Jimmy Ernst
Jimmy Ernst was born in 1920 in Cologne, Germany, the son of painter Max Ernst and art historian Louise Straus-Ernst. Jimmy's parents divorced in 1922, and he was raised by his mother, with occasional but memorable stays with his father, then living in Paris. From an early age Jimmy was exposed to some of the most influential European arts and literary figures of the 1920s.
Ernst's childhood was subject to the harsh economic political realities of post-World War I Germany, which saw a devastating recession and the rise of the Nazi party. Ernst was very much caught in the wake of these tensions, as his mother was Jewish and his father Catholic. By 1933, when Hitler became Chancellor, Louise Straus-Ernst could no longer find work and was forced to immigrate to Paris. She left Jimmy first with her parents, then found him an apprenticeship with a friend, an important printer in Hamburg named Hans Augustin. Augustin would eventually use his influence to secure Jimmy's passage to the United States, in June of 1938.
Jimmy Ernst arrived in New York and eventually found work at the Museum of Modern Art's film department. It was during this lonely time that Ernst began for the first time to paint. Influenced by Hopi Indian ceremonies, jazz music, and the European art that was his personal heritage, Jimmy Ernst brought a unique combination of influences to his canvases that would prove to be harbingers of the New York School.
In 1941, thanks to the Emergency Rescue Committee and Peggy Guggenheim, Max Ernst obtained a visa and passage to the United States, where he was released into Jimmy's care following a short hearing on Ellis Island. The following year Peggy Guggenheim started her influential gallery Art of This Century, with Jimmy as its director. By this time Max and Peggy had married, and Art of This Century was showcasing the work of many of the Surrealist artists who were similarly exiled in America. Jimmy's personal art career also began to gain traction. One of his paintings was acquired by MoMA, and his work was featured as part of the lectures by Gordon Onslow Ford at the New School, which would prove to provide a crucial link between European Surrealism and what became Abstract Expressionism. In 1943 Ernst had his first solo show at the Norlyst Gallery.

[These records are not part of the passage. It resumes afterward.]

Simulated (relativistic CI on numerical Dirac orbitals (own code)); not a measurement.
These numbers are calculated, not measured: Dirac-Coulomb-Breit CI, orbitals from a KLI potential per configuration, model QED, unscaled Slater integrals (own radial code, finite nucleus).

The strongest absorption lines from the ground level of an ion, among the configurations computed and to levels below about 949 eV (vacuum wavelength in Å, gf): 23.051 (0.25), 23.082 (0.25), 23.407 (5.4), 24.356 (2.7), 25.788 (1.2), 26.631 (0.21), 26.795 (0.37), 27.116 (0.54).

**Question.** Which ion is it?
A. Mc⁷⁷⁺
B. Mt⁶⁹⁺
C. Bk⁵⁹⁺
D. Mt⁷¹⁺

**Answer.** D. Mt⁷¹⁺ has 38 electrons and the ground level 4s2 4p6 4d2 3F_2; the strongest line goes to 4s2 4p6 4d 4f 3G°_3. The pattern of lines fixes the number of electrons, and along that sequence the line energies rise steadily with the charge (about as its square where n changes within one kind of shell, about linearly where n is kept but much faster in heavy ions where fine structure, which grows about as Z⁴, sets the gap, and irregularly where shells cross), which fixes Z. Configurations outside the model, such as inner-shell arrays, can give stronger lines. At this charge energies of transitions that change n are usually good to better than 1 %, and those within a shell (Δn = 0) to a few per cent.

In 1947 Jimmy Ernst married Edith Dallas Brody, and they had two children: Amy in 1953 and Eric in 1956. Ernst became a U.S. citizen in 1952 and was awarded a John Simon Guggenheim Fellowship in 1961. While always retaining some elements of the Abstract Surrealism that he had helped to evolve in the 1940s, Ernst's work took on a quiet intimacy that relies on patterning, elaborate detail work, and painterly rigor.
Jimmy Ernst died in 1984, having just published his memoir, A Not-So-Still Life.